Produce growers are getting closer to being able to follow one standard set of food safety rules and undergo a single auditing procedure that assures their compliance.
Following meetings in Chicago late in July, United Fresh Produce Association changed the status of the proposed harmonized GAP (Good Agricultural Practices) standards covering farm operations from “draft” to “final.”
The proposed standards had been on the United Fresh Web site for nearly a year, seeking industry comments.
“At our meeting in Chicago, we looked over all the comments,” said Dave Gombas, senior vice president for food safety and technology. “We made some minor changes and finalized the standards. They are on the Web site, up and ready to be used. We did not finalize the standards for postharvest operations, but we did finalize those for field operations and harvesting.”
Produce growers have complained for several years about multiple audits.
“All our growers do some kind of audit,” said Tim Mansfield with Sun Orchard Fruit Company in Burt, New York. “It’s something we have to do to gain access to a market. Our growers can meet standards, but the problem is the number of standards and the number of audits. We would like to be able to do one audit once a year and be done with it.”
There are nearly 15 different auditing standards in operation in the United States, including such names as Food Processors Association’s FPA-SAFE, SQF, the USA GMP/GAP, GlobalGAP, NSF Davis Fresh, NCSI Americas, PrimusLabs, GFSI, Tesco Nature’s Choice, AIB, and BRC.
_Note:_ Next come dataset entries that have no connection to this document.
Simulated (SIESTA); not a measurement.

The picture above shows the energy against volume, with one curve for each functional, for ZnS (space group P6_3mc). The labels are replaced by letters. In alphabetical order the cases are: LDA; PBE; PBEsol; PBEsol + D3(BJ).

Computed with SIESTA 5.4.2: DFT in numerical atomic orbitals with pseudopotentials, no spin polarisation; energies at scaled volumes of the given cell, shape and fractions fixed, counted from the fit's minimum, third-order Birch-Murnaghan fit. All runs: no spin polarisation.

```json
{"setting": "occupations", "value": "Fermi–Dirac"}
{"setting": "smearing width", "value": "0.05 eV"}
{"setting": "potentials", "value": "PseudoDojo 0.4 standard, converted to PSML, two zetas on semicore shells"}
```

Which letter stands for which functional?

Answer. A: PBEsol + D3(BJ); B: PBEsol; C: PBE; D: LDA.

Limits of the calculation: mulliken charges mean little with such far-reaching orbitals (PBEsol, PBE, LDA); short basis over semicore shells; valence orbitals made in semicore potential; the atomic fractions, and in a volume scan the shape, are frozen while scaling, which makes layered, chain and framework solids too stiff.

“We don’t want to overpromise,” Gombas said. “But now we have one food safety standard that will fit the entire United States.”
Most auditing systems in the United States, except Primus Labs, agreed to participate in the harmonized standard, he said. GlobalGAP is also not fully in.
“We have been working very closely with GlobalGAP and are very close to agreement on all the food safety aspects, but GlobalGAP contains social responsibility factors that go beyond food safety,” he said. “GlobalGAP is creating a subset of those to separate food safety from the other factors. The goal is to have social accountability become a ‘rider,’ an add-on to the food safety parts of the GlobalGAP audit.”
GlobalGAP North America President Kristian Moeller confirmed that the harmonized checklist and a single audit will meet GlobalGAP food safety standards.
How will this work? How can fruit growers be sure you have not merely created one more food safety standard? Good Fruit Grower asked Gombas these questions.
In reviewing the history, he noted, it was food buyers—not growers or the government—who demanded that food providers—growers, packing houses, shippers, etc.—use Good Agricultural Practices in growing produce and Good Handling Practices in processing and packing it.
These buyers forced the development of standards, creating the need for auditors to enforce them. USDA, for example, responded by developing a set of standards and an auditing checklist, but these were not “government standards” imposed on growers. It was a service to growers provided by the government, for a fee. All auditing systems require growers and packers to pay for the costs of auditing.
“The standards were 95 percent the same,” Gombas said. Still, growers wanting access to a market had to comply with the auditing standards specific to a buyer.
“Buyers make the decision of the system they will use,” Gombas said.
Very important in this process was getting buyers to come together to agree to a single, harmonized standard, Gombas said.
Three technical committees were established under the United Fresh umbrella in what became the “Produce GAPs Harmonization Initiative.”
“Many leaders throughout the produce industry have increasingly recognized the cost and inefficiency of multiple standards and audits now being used to measure compliance with Good Agriculture Practices (GAPs),” according to a statement on the United Fresh Web site. “Neither produce suppliers nor retailers and foodservice companies are well served when duplicative standards and audits raise total supply chain costs without enhancement of overall food safety.”
United Fresh hosted a conference on food safety standards in June 2009 and formed three committees to create a single, harmonized standard.
The steering committee was chaired by a person from Chiquita Fresh Express. The operations committee was chaired by a person from Wegman’s. The Technical Working Group was led by a person from McDonald’s. The goal was to develop one standard for food safety in field operations and harvesting and one standard for postharvest operations—“one audit by any credible third party, acceptable to all buyers.”
“The big buyers told us, if you do this, we will come,” Gombas said.
“We’re not done yet,” he added.
A calibration committee has been set up to “train the trainers.” Auditors need to perform an audit to the new checklist, so people need to be trained to train auditors. While this process will take some time, Gombas said, some companies have already said they will use the new harmonized standard immediately. Subway, the sandwich company, said it will use the new standard now, and Wegman’s said it would use it this coming year, Gombas said. USDA has agreed to train auditors to the new checklist.
Gombas said large and small growers, shippers, packers, distributors, foodservice operations, the USDA, auditing companies, and academics participated in the process of creating the standard.
This was developed by the stakeholders, who signed off on the final version, and Gombas said he has every reason to believe they will use it. Growers who want to see the new harmonized checklist can find it at www.unitedfresh.org. Search for GAPs Harmonization Initiative.